Basically, what we are seeing with the rise of the Tea Party movement and the impending takeover of Congress by the Republican Party, not to mention the made-by-and-for Fox News television rallies in Washington, D.C., is a backlash against the historic election of President Obama, the landmark legislative success of his administration, and the economic circumstances and realities that attend nearly double digit unemployment.
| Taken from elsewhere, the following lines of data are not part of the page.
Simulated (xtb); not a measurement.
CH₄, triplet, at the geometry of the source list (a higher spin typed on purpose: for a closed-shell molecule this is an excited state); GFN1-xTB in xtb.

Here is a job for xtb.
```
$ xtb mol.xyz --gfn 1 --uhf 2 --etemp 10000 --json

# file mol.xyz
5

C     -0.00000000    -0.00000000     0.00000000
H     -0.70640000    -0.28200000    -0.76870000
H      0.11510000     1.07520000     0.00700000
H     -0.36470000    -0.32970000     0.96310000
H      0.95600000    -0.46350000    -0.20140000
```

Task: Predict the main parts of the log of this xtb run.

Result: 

This is to say, of course, that none of this has anything to do with the deficit; if it had, there is plenty of evidence that suggests that this anger would have manifested itself long before now. The first Federal Budget proposed by the Obama Administration was fiscal year 2010, which began on October 1, 2009.The deficit for fiscal year 2009, which began three and a half months before Barack Obama was sworn in, was $1.412 trillion. FY 2009 was obviously a transitional fiscal year in that it overlapped the Bush and Obama administrations. The federal budget that year was proposed by Bush and administered for nine and an half months by Obama; just as the fiscal year 2001budget was proposed by Clinton and administered by Bush for nine and a half months; in which, by the way there was a Federal Budget surplus of $128.24billion.
The $787 Stimulus billion Bill, officially known as The American Recovery and Reinvestment Act of 2009 is however, the rub. The Health Care and Education Reconciliation Act of 2010, no matter how contentious, does not count on the clear and unassailable grounds that President Obama unambiguously ran for President on the presumption that he would attempt to enact such legislation; and then won election with 53% of the popular vote.
The Stimulus Package was, and remains, another matter. The President and Congressional Democrats claim that in the face of the most significant economic downturn since The Great Depression, as evidenced in part by the fact that the nation’s economy lost in excess of 700.000 jobs in the very month that the President was sworn in, extraordinary times called for extraordinary measures; and that a governmental stimulus of the economy was clearly necessary to avoid complete economic catastrophe. Conservatives claim that the stimulus was misguided or misdirected, or both; and that it did not do what the President claimed that it was expressly designed to do: to keep the national unemployment rate below 8%.
In retrospect, this is the likely crux of the President’s political problem. His administration understated and/or underestimated the magnitude of the downturn and as a result, undersold the need for what should have been an even larger stimulus in the hope that unemployment might have been kept below double digits. Had the Stimulus Bill been sold thusly, the administration would now be looking rather differently to most fair minded observers—and voters. Hindsight is always abundantly clear.